Boiling Point Elevation Calculator

• Pick a mode (solve ΔTᵦ, new boiling point, or reverse-solve).
• Choose a solvent preset (auto-fills Kᵦ and Tᵦ).
• Set i (electrolyte vs nonelectrolyte) and enter molality m directly — or compute it from masses.
• Click Calculate to get the answer, steps, and thermometer visual.

• Boiling point elevation is a colligative property: ΔTᵦ = i·Kᵦ·m.
• New boiling point: Tᵦ,new = Tᵦ,normal + ΔTᵦ.
• Molality from masses: m = (mass/MW) / (kg solvent).

Example 1 — NaCl in water (idealized)

A solution has molality m = 0.75 mol/kg of NaCl in water. Assume ideal dissociation i = 2. For water, Kᵦ = 0.512 °C·kg/mol and Tᵦ,normal = 100.0°C.

1. Compute elevation: ΔTᵦ = i·Kᵦ·m = 2·0.512·0.75 = 0.768°C
2. New boiling point: Tᵦ,new = 100.0 + 0.768 = 100.768°C

Note: Real NaCl solutions often have i < 2 depending on concentration.

Example 2 — Sugar in ethanol (nonelectrolyte)

A solution contains a nonelectrolyte (like sugar), so i ≈ 1. The molality is m = 0.30 mol/kg in ethanol. For ethanol, Kᵦ = 1.22 °C·kg/mol and Tᵦ,normal = 78.37°C.

1. Compute elevation: ΔTᵦ = i·Kᵦ·m = 1·1.22·0.30 = 0.366°C
2. New boiling point: Tᵦ,new = 78.37 + 0.366 = 78.736°C

This is why the solvent matters: different solvents have different Kᵦ values.

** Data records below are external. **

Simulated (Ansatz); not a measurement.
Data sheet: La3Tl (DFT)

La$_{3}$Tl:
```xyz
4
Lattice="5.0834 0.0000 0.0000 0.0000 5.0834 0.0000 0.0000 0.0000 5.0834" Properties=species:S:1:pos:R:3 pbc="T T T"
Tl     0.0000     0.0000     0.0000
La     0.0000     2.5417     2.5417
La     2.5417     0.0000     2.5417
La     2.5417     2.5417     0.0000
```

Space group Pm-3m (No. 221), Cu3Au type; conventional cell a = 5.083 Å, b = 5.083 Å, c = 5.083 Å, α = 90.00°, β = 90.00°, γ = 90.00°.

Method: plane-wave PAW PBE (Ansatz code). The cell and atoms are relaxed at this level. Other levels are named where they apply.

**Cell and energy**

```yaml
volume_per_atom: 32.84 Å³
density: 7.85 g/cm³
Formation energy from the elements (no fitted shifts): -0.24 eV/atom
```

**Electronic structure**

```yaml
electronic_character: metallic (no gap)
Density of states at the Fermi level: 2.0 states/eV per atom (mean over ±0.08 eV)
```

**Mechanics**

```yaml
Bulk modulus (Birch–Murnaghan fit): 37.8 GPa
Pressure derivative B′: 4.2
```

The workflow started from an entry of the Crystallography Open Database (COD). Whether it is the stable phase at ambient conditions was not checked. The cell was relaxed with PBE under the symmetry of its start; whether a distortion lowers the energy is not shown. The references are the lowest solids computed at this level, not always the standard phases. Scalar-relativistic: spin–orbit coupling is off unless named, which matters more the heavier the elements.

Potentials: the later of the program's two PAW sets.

Example 3 — Reverse: solve molality from ΔTᵦ

A solution in water has a measured boiling point elevation of ΔTᵦ = 1.20°C. The solute is a nonelectrolyte, so i = 1. For water, Kᵦ = 0.512 °C·kg/mol and Tᵦ,normal = 100.0°C. Find the molality and the new boiling point.

1. Start with ΔTᵦ = i·Kᵦ·m
2. Rearrange: m = ΔTᵦ/(i·Kᵦ)
3. Plug in: m = 1.20/(1·0.512) = 2.34375 mol/kg
4. New boiling point: Tᵦ,new = 100.0 + 1.20 = 101.20°C

Big takeaway: even a “small” temperature shift can imply a pretty concentrated solution when Kᵦ is small (like water).